Reputation: 19379
The following expression works well extracting the portion of data
string that starts with the word Block
followed by open bracket {
and ending with the closing bracket '}':
data ="""
Somewhere over the rainbow
Way up high
Block {
line 1
line 2
line 3
}
And the dreams that you dreamed of
Once in a lullaby
"""
regex = re.compile("""(Block\ {\n\ [^\{\}]*\n}\n)""", re.MULTILINE)
result = regex.findall(data)
print result
which returns:
['Block {\n line 1\n line 2\n line 3\n}\n']
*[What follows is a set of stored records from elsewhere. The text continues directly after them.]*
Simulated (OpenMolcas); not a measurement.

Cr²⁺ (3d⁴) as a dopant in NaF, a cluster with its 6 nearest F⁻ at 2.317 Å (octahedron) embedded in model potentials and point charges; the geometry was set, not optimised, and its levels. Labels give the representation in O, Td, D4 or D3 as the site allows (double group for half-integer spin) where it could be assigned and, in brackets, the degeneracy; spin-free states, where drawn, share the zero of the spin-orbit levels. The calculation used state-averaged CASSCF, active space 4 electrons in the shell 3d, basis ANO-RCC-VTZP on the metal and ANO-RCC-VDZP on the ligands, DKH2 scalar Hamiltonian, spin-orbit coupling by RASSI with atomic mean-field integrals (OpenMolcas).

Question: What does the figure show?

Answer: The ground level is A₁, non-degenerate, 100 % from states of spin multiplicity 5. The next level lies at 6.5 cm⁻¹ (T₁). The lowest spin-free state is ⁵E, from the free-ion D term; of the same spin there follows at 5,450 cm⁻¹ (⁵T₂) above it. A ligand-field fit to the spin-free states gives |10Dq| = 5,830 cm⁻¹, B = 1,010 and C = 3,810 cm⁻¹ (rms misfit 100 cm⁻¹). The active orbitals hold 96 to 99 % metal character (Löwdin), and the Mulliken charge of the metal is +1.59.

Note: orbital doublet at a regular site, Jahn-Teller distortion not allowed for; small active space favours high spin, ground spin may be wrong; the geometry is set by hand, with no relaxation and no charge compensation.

But if there is another curly bracket inside of the Block portion of the string the expression breaks returning an empty list:
data ="""
Somewhere over the rainbow
Way up high
Block {
line 1
line 2
{{}
line 3
}
And the dreams that you dreamed of
Once in a lullaby
Block {
line 4
line 5
{{
}
line 6
}
Somewhere over the rainbow
Blue birds fly
And the dreams that you dreamed of
Dreams really do come true ooh oh
"""
How to modify this regex expression to make it ignore the brackets that are inside of the Blocks and yet each block is returned as the separate entity in result
list (so each Block could be accessed separately)?
Upvotes: 0
Views: 58
Reputation: 85
I would suggest you to use:
(Block ?{\n ?[^$]+?\n}\n)
Since python matches greedy, we use ? to be non-greedy.
Worked well for me. In addition I would recommend you the use of https://regex101.com/
Best Regards
Upvotes: 0
Reputation: 17964
Wouldn't this work?
regex = re.compile("""(Block\ {\n\ [^\}]*\n}\n)""", re.MULTILINE)
In the version you've posted, it is exiting the match whenever it comes across a second opening brace, even though you want it to exit upon the first closing brace. If you want nested opening / closing braces that's another story.
Upvotes: 1